Unoffical empeg BBS

Quick Links: Empeg FAQ | RioCar.Org | Hijack | BigDisk Builder | jEmplode | emphatic
Repairs: Repairs

Topic Options
#128012 - 25/11/2002 22:25 Spam list & script request
leftyfb
enthusiast

Registered: 04/03/2002
Posts: 217
Loc: Lowell, MA
For anyone using sendmail's spam filtering, i've attached a list i've made up from all the spam i've gotten for about a year now. Just thought someone else might benefit from a few less spam emails in their inbox.

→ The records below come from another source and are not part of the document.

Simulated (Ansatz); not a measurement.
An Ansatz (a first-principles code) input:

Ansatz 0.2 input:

The request I have is for anyone good with linux scripting. The list I made from manually grepping my "spam" mail folder on the server with a criteria of "Received:" and outputed to a file which I then edited to contain 1 line per ip/host address. Then searched for duplicates using excel, appended to my current /etc/mail/access file, searched for dupes again in excel, and just to be picky, sorted the whole thing. Then added REJECT at the end of each line, saved back to the /etc/mail/access file, used the makemap cmd to create the /etc/mail/access.db file and restarted sendmail.

Now I know this could be automated with the proper scripting using the right grep and sed, searching for the right criteria and filters and being able to append to my current access file, filtering out dupes again, running makemap and then restarting sendmail.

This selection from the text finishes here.